Another aspect of the automated teller's machine comprises the above-described control unit and output unit, and the above-described control data are encrypted according to a predetermined algorithm when being transmitted from the control unit to the output unit.

If the control data to be transmitted from the control unit to the output unit are encrypted, the contents cannot be easily analyzes and the data cannot be altered, even if information used in the automated teller's machine is tapped. Accordingly, security can be improved.

The above-described automated teller's machine can also be configured in such a way that a key for the above-described encryption can be modified based on a parameter used inside the apparatus. Generally speaking, in a system where a key for encryption is periodically or non-periodically modified, complex cryptography is implemented. Accordingly, the security of the automated teller's machine can be further improved.
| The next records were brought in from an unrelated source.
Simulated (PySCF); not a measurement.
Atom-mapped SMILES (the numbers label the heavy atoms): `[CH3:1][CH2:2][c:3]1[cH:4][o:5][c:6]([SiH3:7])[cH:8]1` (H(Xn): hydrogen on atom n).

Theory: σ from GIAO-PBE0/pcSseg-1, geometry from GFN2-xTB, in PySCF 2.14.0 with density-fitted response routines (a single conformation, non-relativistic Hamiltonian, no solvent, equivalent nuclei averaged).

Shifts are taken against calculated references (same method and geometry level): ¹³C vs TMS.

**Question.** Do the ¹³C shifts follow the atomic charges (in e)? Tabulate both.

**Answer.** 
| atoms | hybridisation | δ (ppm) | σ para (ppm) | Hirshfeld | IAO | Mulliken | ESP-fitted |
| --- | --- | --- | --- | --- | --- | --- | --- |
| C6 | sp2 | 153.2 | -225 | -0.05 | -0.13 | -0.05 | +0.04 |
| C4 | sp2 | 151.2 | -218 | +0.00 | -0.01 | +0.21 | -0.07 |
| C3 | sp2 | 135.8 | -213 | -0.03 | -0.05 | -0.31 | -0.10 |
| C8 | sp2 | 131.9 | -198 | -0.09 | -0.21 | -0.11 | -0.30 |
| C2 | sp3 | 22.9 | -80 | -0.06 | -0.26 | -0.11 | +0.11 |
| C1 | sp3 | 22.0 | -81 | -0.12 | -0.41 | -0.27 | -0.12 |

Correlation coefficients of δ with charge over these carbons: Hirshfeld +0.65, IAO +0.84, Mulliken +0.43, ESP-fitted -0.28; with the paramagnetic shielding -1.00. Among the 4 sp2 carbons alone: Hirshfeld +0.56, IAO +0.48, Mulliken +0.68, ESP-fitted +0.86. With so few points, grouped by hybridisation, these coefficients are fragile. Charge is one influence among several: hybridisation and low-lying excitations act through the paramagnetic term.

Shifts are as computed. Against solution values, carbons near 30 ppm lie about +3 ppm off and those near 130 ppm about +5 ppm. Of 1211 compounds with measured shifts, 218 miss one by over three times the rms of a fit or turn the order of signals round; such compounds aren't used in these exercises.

BRIEF DESCRIPTIONS OF THE DRAWINGS

FIG. 1 shows an example configuration of the conventional automated teller's machine.

FIG. 2 shows the configuration of one preferred embodiment of the automated teller's machine of the present invention.

FIG. 3 shows the configuration of the encryption unit provided in the main control unit.

FIG. 4 shows the configuration of the encryption unit provided in the cash input/output unit.

FIG. 5A shows the illegal transaction in the case where an illegal main control unit is installed.

FIG. 5B shows the illegal transaction in the case where an illegal cash input/output unit is installed.

FIG. 6 shows mutual authorization procedures using a secret key cipher system.

FIG. 7 shows mutual authorization procedures using a public key cipher system.

FIG. 8 shows the encryption procedures between the main control unit and the cash input/output unit.

FIG. 9 is a flowchart showing the process of encrypting control data in the main control unit.

FIG. 10 is a flowchart showing the process of receiving encrypted control data in the cash input/output unit.

FIG. 11 shows the procedures for updating an initial key.

FIG. 12 is a flowchart showing the process of updating an initial key in the main control unit.

FIG. 13 is a flowchart showing the process of updating an initial key in the cash input/output unit.

FIG. 14 shows the encryption procedures at the time of deposit.

DESCRIPTION OF THE PREFERRED EMBODIMENTS

The preferred embodiments of the present invention are described below with reference to the drawings.

FIG. 2 shows the configuration of one preferred embodiment of the automated teller's machine of the present invention. The automated teller's machine 1 comprises a user interface unit 101, a main control unit 10 and a cash input/output unit 50. The automated teller's machine 1 is connected to a host 111 via a network 112. The host 111 includes a database for storing customer information (including information for managing the account of each customer).

For the user interface unit 101, an existing user interface unit can be used without modification, and includes a card process unit 121, a printer process unit 122 and an input/display process unit 123.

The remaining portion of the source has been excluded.